MediaWiki search bugs

From Exterior Memory
(Redirected from MediaWiki search tuning)
Jump to: navigation, search

Short Words are Never Found

Problem

Searching in MediaWiki gives no results while searching for words of 3 letters or shorter.

For example, searching on "PHP", "XML", "IP", etc. results in no hits, even while those words are present on one of the Wiki pages.

Reason

MediaWiki uses MySQL full text search, which by default only indexes words of 4 characters or longer.

Resolution

You can change this in the MySQL server configuration.

Open /etc/my.conf (/etc/mysql/my.conf on Debian) and add the following parameter after the "[mysqld]" section:

[mysqld]
ft_min_word_len=2

Than, restart mysql. For example using:

sudo /etc/init.d/mysql restart

More information

The result of this change is that the index for full text searches now also contains 2 and 3 letter long words. After restarting, the information is re-indexed.

http://dev.mysql.com/doc/refman/4.1/en/fulltext-fine-tuning.html

Drawbacks

The ft_min_word_len can only be set per server, not per database. So this change also applies to other users of the same database. The only disadvantage I can think of is that the size of the index files increases needlesly in some cases.
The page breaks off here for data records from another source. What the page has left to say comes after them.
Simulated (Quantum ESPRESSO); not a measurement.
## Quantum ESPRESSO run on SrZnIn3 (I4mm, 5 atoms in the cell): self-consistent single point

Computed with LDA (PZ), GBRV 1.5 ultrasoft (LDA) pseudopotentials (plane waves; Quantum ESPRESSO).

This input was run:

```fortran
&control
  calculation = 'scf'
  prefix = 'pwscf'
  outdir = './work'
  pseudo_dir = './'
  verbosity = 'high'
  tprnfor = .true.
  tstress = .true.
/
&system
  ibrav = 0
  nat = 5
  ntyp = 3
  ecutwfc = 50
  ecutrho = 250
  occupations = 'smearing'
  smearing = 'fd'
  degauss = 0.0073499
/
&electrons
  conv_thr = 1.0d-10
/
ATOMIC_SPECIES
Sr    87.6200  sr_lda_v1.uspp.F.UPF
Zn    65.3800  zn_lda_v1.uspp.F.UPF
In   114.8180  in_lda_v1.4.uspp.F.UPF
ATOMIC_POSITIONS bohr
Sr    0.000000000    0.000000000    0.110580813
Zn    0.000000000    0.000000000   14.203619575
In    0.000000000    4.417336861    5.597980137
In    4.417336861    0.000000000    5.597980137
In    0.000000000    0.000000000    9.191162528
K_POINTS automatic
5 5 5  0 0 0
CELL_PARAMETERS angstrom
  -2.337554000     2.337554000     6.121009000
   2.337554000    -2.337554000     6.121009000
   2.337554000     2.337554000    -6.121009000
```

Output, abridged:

I added a feature request to MySQL to allow a per-database configuration. See: MySQL bug #12657 and MySQL bug #18695.

Duplicate Pages in Search Results

Problem

The search results of this very wiki gave multiple pages. E.g. searching for LaTeX returned the results

Instead of each page just once:

Reason

For some reason, my searchindex table did contain duplicate entries, one for each time the page was updated.

This should not be possible, as each entry in the table should be for a unique page id. Obviously, this was not the case for me.

Resolution

I deleted and recreated the searchindex table, and repopulated it with data.

To delete and recreate the table (the SQL can be found in the file maintenance/tables.sql):

DROP TABLE searchindex;
CREATE TABLE searchindex (
  si_page int unsigned NOT NULL,
  si_title varchar(255) NOT NULL default ,
  si_text mediumtext NOT NULL,
  UNIQUE KEY (si_page),
  FULLTEXT si_title (si_title),
  FULLTEXT si_text (si_text)
) ENGINE=MyISAM;

Reindex Search Table

The updateSearchIndex.php script reindexes recently changed pages. Unfortunately, the recently changes table is purged after 13 weeks. You first need to repopulate the recent changes table.

In LocalSettings.php, set the recentchanges expiry time to very long:

$wgRCMaxAge = 10*365*24*3600;  # 10 years

Rebuild the recentchanges database:

php maintenance/rebuildrecentchanges.php

To repopulate the search index, run the updateSearchIndex.php script:

php maintenance/updateSearchIndex.php -s 19930101000000 20930101000000

(this updates all pages created between 1993 and 2093).

Test

To test if everything works as it should, create and update an searchindex row (this example adds entry with page id 99999; make sure this does not exist in your wiki before trying this):

REPLACE INTO searchindex (si_page,si_title,si_text) VALUES (99999,'sandbox search test page','list of keywords number one');
REPLACE INTO searchindex (si_page,si_title,si_text) VALUES (99999,'sandbox search test page','list of keywords number two');

If all works as planned, only the last entry with a given si_page should be present:

mysql> SELECT (si_page,si_title,si_text) FROM searchindex WHERE si_page=99999;
+---------+--------------------------+-----------------------------+
| si_page | si_title                 | si_text                     |
+---------+--------------------------+-----------------------------+
|   99999 | sandbox search test page | list of keywords number two | 
+---------+--------------------------+-----------------------------+
1 row in set (0.00 sec)

If you get two rows, this fails.

To delete the test entry, simply execute:

DELETE FROM searchindex WHERE si_page=99999;

Host names are Never Found

Problem

Searching in MediaWiki for `hostname` does not list pages that include `hostname.example.org`.

Reason

My hypothesis:

MediaWiki seems to treat `hostname.example.org` as a single word.

Resolution

Search as if `hostname` is a partial word. E.g. search for `hostname*`.

Note: I hope it is also possible to change the word delimiter (word separator) for the indexer. However, I have not found a way how to do that (yet).